Mind the income gap

We often hear about growing income gaps in our society. But there is one particular income gap that is not talked about quite so much – the income gap between you and your future self. The word pension is, at best, viewed as boring and, at worst, viewed with suspicion and negativity.

Speaking recently at the NOW: Pensions’ Employer Forum, I explained that I prefer to think about my pension as a replacement income for the period when I decide I want to stop working full time. Building up a replacement income should be straightforward. It should be a utility that works seamlessly without forcing us to become specialists – pretty much like having water and electricity in our homes.

I think that this is often seen as complicated because pension experts use very technical language, talking about different investment strategies and attitudes to risk. Most of us have a fulltime job, so when getting home we don’t want a second job as our own personal investment banker. In addition, it is difficult to outperform the investment portfolios that are already offered as a default in auto enrolment. Instead, we should direct our attention and energy to the big decisions that really make a difference for our future selves.

Let’s get practical. Jane is 32 years young and lives in the East Midlands. She works as an office manager and earns £29,000 per year, which is close to national average for women of her age. The current maximum replacement income provided by the government at State Pension age is £8,546, about one third of her current income. This is roughly what she could expect if she decided to opt-out of auto enrolment. But if Jane stays auto enrolled, she will save 8% of her qualifying income over the next 40 years. Her total replacement income will then be almost two thirds of her current income. Auto enrolment significantly reduces her income gap with her future self.

Is the remaining income gap a problem for Jane? That depends on the lifestyle that Jane wants later in life, whether she is home owner and has access to other savings. It is not the size of Jane’s income that will determine if she will feel wealthy later in life, it is the size of her future expenses. If Jane thinks the gap is too big, she can reduce it further by working part-time beyond the State Pension age and/or signing up today to pay more in each month.

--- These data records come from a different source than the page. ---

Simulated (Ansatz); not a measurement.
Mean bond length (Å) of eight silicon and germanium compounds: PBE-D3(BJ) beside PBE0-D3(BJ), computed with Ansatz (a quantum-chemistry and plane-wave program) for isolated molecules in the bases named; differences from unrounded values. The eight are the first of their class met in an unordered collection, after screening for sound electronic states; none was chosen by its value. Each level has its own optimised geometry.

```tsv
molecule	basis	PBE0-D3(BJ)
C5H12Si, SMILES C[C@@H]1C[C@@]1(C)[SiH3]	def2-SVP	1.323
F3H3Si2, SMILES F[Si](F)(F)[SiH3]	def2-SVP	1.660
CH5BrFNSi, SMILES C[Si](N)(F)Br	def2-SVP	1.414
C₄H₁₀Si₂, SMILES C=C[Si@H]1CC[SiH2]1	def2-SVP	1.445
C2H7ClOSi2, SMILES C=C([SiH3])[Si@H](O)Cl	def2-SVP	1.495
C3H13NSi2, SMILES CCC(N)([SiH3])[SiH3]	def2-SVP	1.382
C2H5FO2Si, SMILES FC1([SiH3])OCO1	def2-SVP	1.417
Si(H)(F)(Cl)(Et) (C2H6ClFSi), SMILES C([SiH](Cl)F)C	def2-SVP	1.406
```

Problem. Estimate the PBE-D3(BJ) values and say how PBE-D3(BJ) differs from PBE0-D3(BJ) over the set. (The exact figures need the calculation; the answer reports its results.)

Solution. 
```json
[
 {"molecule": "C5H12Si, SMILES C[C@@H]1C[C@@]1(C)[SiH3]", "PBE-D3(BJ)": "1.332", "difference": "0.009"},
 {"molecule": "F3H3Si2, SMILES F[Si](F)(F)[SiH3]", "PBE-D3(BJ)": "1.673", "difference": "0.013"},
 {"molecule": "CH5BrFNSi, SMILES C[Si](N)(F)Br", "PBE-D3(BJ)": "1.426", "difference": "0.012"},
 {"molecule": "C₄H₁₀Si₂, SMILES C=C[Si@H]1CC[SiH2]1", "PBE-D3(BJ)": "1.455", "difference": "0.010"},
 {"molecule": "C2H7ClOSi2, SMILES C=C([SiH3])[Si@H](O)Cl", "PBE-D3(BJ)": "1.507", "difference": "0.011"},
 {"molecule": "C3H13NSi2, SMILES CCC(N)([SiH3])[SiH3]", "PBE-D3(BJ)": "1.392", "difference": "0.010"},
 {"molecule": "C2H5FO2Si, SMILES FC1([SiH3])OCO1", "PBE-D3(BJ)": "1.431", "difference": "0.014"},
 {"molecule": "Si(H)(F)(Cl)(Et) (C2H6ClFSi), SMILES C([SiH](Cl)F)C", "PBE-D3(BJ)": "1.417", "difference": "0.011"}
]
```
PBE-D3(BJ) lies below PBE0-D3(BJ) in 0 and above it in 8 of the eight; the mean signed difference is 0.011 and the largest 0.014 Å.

Your pension savings should be a basic utility that does not require you to micro manage it. My personal suggestions are:

1. Don’t opt out, stay auto enrolled
2. Start saving early in life
3. Don’t worry about investments, the default is great.

When your life situation changes, for example getting a new job, buying a house or having children, you should put some time aside and think about your future self. Focus on the decisions that matter, for you today and for your future self – because both of you are worth it!